Typing unicode strings problem

Help
2011-07-06
2013-05-28
  • kirill yashuk
    kirill yashuk
    2011-07-06

    Hello! I`ve got trouble with  creator.textShow("my hieroglyph string")

    As I read it in the PDF spec, I should be able to output unicode strings. My problem with jPod is that I textShow() is using current font encoding. All the fonts supplied are single-byte fonts and are not suitable for unicode. I don`t want to include heavy fonts in my app(as I`m running it on a phone).

    So.. can I somehow just define a font I want my pdf to use(assuming it exists on some other device, which will be opening the result document)?

    Also tried storing a FontDescriptor using page.getResources().addFontResource(); but resources of pages and the doc itself are null all the time. Probably If I had the descriptor in my doc, I`d be able to output text with low level BT…ET.

     
  • mtraut
    mtraut
    2011-07-07

    jPod uses the current font encoding as thats the only way to do it. Otherwise a reader is not able to decode. If you want another encoding, you just assign it to the font.
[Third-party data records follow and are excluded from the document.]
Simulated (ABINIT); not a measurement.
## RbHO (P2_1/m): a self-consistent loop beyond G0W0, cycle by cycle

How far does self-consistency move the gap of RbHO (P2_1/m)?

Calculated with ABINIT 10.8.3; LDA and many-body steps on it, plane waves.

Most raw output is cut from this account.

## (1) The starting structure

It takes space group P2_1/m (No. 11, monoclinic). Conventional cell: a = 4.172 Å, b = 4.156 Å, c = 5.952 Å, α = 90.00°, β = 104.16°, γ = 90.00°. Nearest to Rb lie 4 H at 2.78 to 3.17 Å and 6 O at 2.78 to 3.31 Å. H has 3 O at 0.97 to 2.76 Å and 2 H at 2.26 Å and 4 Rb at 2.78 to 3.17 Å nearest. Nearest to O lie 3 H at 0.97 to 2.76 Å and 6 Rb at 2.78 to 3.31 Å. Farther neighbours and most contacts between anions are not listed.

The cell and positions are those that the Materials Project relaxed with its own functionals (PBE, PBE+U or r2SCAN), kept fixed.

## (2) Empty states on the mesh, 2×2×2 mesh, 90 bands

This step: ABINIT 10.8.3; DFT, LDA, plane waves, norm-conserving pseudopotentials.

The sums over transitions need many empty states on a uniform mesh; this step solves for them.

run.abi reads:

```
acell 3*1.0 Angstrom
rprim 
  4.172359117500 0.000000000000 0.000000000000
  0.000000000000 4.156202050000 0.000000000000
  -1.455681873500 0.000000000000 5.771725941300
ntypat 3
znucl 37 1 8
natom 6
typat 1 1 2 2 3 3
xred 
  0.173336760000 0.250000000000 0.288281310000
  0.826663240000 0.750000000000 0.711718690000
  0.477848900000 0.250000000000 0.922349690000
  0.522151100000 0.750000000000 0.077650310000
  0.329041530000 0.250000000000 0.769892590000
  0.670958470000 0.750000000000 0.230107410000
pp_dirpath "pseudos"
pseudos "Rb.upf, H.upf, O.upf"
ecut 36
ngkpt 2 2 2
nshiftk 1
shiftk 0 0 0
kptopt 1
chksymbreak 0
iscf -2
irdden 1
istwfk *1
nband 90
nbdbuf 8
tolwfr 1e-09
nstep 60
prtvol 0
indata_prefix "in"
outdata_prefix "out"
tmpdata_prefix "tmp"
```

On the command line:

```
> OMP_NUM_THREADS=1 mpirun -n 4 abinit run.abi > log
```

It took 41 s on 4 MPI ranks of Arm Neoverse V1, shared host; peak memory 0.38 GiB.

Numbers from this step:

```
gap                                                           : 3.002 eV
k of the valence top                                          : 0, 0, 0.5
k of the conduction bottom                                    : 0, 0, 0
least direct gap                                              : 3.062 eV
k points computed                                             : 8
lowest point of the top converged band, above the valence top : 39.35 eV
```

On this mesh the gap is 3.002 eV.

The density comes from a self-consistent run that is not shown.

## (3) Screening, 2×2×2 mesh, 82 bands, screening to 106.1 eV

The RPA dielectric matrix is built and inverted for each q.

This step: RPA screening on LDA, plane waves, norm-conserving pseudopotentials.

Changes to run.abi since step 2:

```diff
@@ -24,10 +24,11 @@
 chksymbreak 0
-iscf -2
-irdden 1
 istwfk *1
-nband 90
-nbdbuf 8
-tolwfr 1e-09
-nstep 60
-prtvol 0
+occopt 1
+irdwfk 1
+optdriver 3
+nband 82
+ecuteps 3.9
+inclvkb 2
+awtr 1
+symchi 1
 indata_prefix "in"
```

    As far as i remember there are no fonts supplied with jPod (talking about jPodRenderer?) as none are needed. The fonts supplied with jPodRenderer are not "single byte fonts". A font is just a collection of glyphs, accessed by index or adobe glyph name. An encoding maps character codepoint to glyphs. The fonts supplied by URW++ have a complete international character set - just select an appropriate encoding.

    PDF standard encodings (not fonts) are single byte - but that suits a very wide range of applications (Remember that most of the time a PDF is static and will not receive new characters in unforseen languages). These encodings are used by the PDSingleFont subtypes. This is by no means a restriction on the available glyph set.

    If you absolutely need more than 256 characters in a single font, the next step to take is to construct a multibyte encoding and using a composite font (Type 0). There is a whole chapter of its own on this topic in the spec. This way you can index a font (for example the jPodRenderer type 1 fonts) using plain double byte ints or a "CID to GID" map with a TrueType font. This is a little bit advanced stuff.

    If your resources are null - create them. Its an object like all the others - see snippet from CSCreator.

        protected PDResources getResources() {
            if (resources == null) {
                resources = getResourcesProvider().getResources();
                if (resources == null) {
                    resources = (PDResources) PDResources.META.createNew();
                    getResourcesProvider().setResources(resources);
                }
            }
            return resources;
        }
    

    But theres no improvement in doing the work of CSCreator yourself, mangling with "BT" and "ET". You can't circumvent the spec… You need a font, set an ancoding and encode the character codepoint with this encoding before streaming the encoded value in a graphics text object.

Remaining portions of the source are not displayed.